A lit up question mark.

By Niamh O’Connell, senior business development manager at CasperLabs.

Companies have relied on commercial storage providers to house their data since the 1960s – and when cloud services were introduced in the 2000s, early adopters quickly benefited from greater scalability, flexibility, fewer maintenance responsibilities, and improved security. 

Today, blockchain technology is similarly poised to transform how companies store, access, track, and protect data. But for many companies, questions around just how blockchain works – and how it can meet the operational needs of businesses – remain.

Below, we dive into some of the top ones.

How does enterprise blockchain compare to the cloud?

Both blockchain and cloud are disruptive tools that distribute compute and storage across a network. In the cloud, data is spread across servers, while blockchain stores data on several nodes. Each tool is used to reduce risk as businesses manage critical components of their infrastructure.

Can organizations use both blockchain and cloud technology?

The network of nodes that form a blockchain can, and often do, run on a cloud server infrastructure. Leveraging cloud infrastructures, companies can operate nodes and other services within specific location zones for increased data security, data privacy and regulatory compliance.

By decentralizing cloud networks, blockchain can enable greater data sharing and power a variety of cloud applications, including cloud storage and computation.

For example, if your company uses AWS cloud services, choosing a blockchain protocol that is integrated with that provider enables users to deploy node infrastructure directly via AWS marketplace.

Blockchain has been notorious for being inaccessible to mainstream developers. Is that changing?

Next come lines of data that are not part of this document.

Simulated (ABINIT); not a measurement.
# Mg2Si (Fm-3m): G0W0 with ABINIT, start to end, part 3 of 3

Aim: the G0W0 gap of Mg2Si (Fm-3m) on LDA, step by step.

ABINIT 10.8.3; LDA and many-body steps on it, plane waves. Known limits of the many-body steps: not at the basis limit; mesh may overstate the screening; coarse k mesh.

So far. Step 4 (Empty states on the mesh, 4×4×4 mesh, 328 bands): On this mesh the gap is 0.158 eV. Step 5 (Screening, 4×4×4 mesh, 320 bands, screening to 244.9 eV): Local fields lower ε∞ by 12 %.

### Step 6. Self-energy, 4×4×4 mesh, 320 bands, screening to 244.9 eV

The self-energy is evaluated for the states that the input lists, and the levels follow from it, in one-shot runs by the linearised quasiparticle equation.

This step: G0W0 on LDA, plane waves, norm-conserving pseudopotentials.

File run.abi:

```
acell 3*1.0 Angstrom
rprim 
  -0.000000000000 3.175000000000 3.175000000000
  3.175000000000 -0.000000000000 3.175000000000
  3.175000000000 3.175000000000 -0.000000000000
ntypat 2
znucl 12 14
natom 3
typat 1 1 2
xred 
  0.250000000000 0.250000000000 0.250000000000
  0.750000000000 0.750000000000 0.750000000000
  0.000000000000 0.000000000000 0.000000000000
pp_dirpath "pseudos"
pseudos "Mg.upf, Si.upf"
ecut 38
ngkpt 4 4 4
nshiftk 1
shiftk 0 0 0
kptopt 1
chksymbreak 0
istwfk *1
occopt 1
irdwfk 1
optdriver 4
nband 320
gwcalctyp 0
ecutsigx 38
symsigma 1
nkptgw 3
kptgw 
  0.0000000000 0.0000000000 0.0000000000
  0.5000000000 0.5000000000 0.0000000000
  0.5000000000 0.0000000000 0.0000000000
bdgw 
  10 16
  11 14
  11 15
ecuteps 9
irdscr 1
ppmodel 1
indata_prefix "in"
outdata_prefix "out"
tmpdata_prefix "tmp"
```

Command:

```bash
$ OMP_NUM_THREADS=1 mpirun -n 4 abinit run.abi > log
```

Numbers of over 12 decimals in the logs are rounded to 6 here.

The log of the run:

Yes, we’re seeing a movement towards greater accessibility. Ideally, developers should be able to implement blockchain by plugging into given use cases without the need to understand the underlying tech. For example, low-code decentralized platforms that allow developers to build dApps. Such platforms reduce the complexity of wallet management and connectors.

True or false: Once data is added to the blockchain, it cannot be changed.

Neither. One of the key features of blockchain is its immutability, meaning that once a transaction is recorded, it’s permanent.

However, smart contracts that are highly programmable, stored on a blockchain, can be programmed to be immutable or upgradeable, meaning that metadata can be changed if specified.

Let’s say you program an NFT contract for house records to be upgradeable. That means metadata such as the owner can be added and consequently changed. You can read more about this here.

Private versus public blockchain – what’s the better option for businesses today? Are there other network types developers should consider?

The best option is a network that will meet businesses’ specific requirements and enable them to achieve their desired results. There are advantages and tradeoffs to both private and public blockchains including control, trust, and flexibility. And, there’s now a growing need for hybrid blockchains that enable businesses to transition data from highly configurable private networks to hybrid and public environments, where greater transparency of data integrity is critical to a businesses operation.

With IBM, we’ve built an atomic cross-chain asset/token swap solution that demonstrates how you can exchange a token on a public blockchain like Casper with a token on a private chain such as hyperledger fabric. This enables deployments on enterprises’ private infrastructure without leaking data of the underlying asset, while having collective trust from the public chain.

What’s next for blockchain? Where will it be in 10 years?

We’ll see trends that we’ve experienced in cloud computing play out in the blockchain realm. For instance, once the novelty of server virtualization became the standard, new capabilities like serverless functions came to market. Blockchains have a similar capability with programmable smart contracts, which allow users to call functions from the blockchain. This will only grow in application scope and scale – just as cloud computing services have.

Blockchain will be a fundamental infrastructural tool that is integrated into the technologies we use daily. Mass adoption is inevitable.